We live in a world of sports. Americans are passionate about baseball, football, and basketball. Canadians live and breathe hockey, we are told. The British are so into football (what we call soccer in the States) that the sport has caused riots. Indians and Pakistanis stop everything else, and even share space in a pub, during the cricket matches between those two nations. And don’t dare get an Irishman started on hurley, football, or Irish-rules rugby. All of these sports have as one goal determining who is the best, who is number one. After a championship (or even before it) you can see people waving giant foam fingers and chanting “we’re number one.”
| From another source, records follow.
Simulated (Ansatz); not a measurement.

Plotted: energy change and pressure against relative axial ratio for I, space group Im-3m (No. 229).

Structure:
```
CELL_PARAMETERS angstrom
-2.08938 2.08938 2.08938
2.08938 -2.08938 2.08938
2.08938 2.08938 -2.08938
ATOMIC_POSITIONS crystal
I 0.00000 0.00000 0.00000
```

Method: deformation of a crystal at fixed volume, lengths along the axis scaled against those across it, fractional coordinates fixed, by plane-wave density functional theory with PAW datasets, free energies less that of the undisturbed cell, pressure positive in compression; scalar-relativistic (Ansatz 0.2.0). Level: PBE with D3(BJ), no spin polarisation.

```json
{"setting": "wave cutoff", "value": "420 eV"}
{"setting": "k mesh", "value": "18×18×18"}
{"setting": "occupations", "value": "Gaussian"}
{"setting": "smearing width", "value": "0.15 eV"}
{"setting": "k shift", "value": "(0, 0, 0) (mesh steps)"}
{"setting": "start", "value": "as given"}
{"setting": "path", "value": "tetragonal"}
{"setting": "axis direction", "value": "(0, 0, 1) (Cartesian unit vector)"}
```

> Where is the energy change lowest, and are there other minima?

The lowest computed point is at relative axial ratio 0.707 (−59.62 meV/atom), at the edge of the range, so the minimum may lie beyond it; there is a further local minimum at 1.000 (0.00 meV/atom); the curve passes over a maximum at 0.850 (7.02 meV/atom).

Sports are fun. Sport has its place in life. Some even say baseball is life. But sports have this one failing. Very often they are based on a faulty premise: some person or team can actually be number one. Even the mighty New York Yankees may temporarily claim to be number one, but that is fleeting. (Just look at them in recent years.) In sports a number one ranking is for such a short time that it really means very little. There is only one who can lay claim to being number one, and with Him it is a permanent claim.
“Hear, O Israel: The LORD our God, the LORD is one: And thou shalt love the LORD thy God with all thine heart, and with all thy soul, and with all thy might.” (Deut 6:4-5) This is the cornerstone of Jewish life. It is repeated several times a day. “The LORD is one.”
Generally people look at this passage and take it to mean simply that there is one God. We are to honor no other gods because there is only one God. While this is definitely part of the meaning of the passage, it is not the whole meaning.
The LORD is one. Our God is number one. Not the Yankees; not Manchester United; not the winner of the World Cup, Stanley Cup, Lombardi Trophy, or the World Serious. God is number one. He is now and always number one. While that includes the thought that there is no other god like him, it means so much more.
If God is number one, that means that everything else and everyone else is not number one. “Thou shalt have no other gods before me.” (Ex 20:3) Since God is number one, that command to the Jewish people is, in one sense, essentially meaningless. Since no other god can possibly be before God, how could we put someone in that position? That would by like saying the Chicago Cubs are the best team in the past hundred years. You could say that, but you would clearly be wrong. You could say that a piece of wood is better than God, but that would not make it so. The real meaning of this command, then, may be to be real. God is number one, so root for him. Be on his team.
Because God is number one, all creation is subject to him. And because he created all, he is number one. Kind of a vicious circle, that. If you can find anyone that can create like God did, then God is not number one. “Where wast thou when I laid the foundations of the earth? declare, if thou hast understanding. Who hath laid the measures thereof, if thou knowest?” (Job 38:4-5)
More than that, because God is number one, he will win. Life is more than a sport. Life is, so to speak, life and death. It is not a mere game; it is deadly serious. If that is true, it behooves us to be on the winning side. God’s side is the winning side. Always!
“If God be for us, who can be against us?” (Rom 8:31) “Nay, in all these things we are more than conquerors through him that loved us.” (Rom 8:37) When we are on God’s team we can always say, “We’re number one, because our God is number one.”
Singer JJ Heller planned on a basketball career. She was a star in high school. Everything looked good for a stellar college career. But in her freshman year of college she started missing shots that had been easy for her. That year was a disappointment. The following year she started writing and performing songs in praise of God. Now those hopes for a basketball career have been totally replaced by her singing career. She learned that sports are not number one; God is.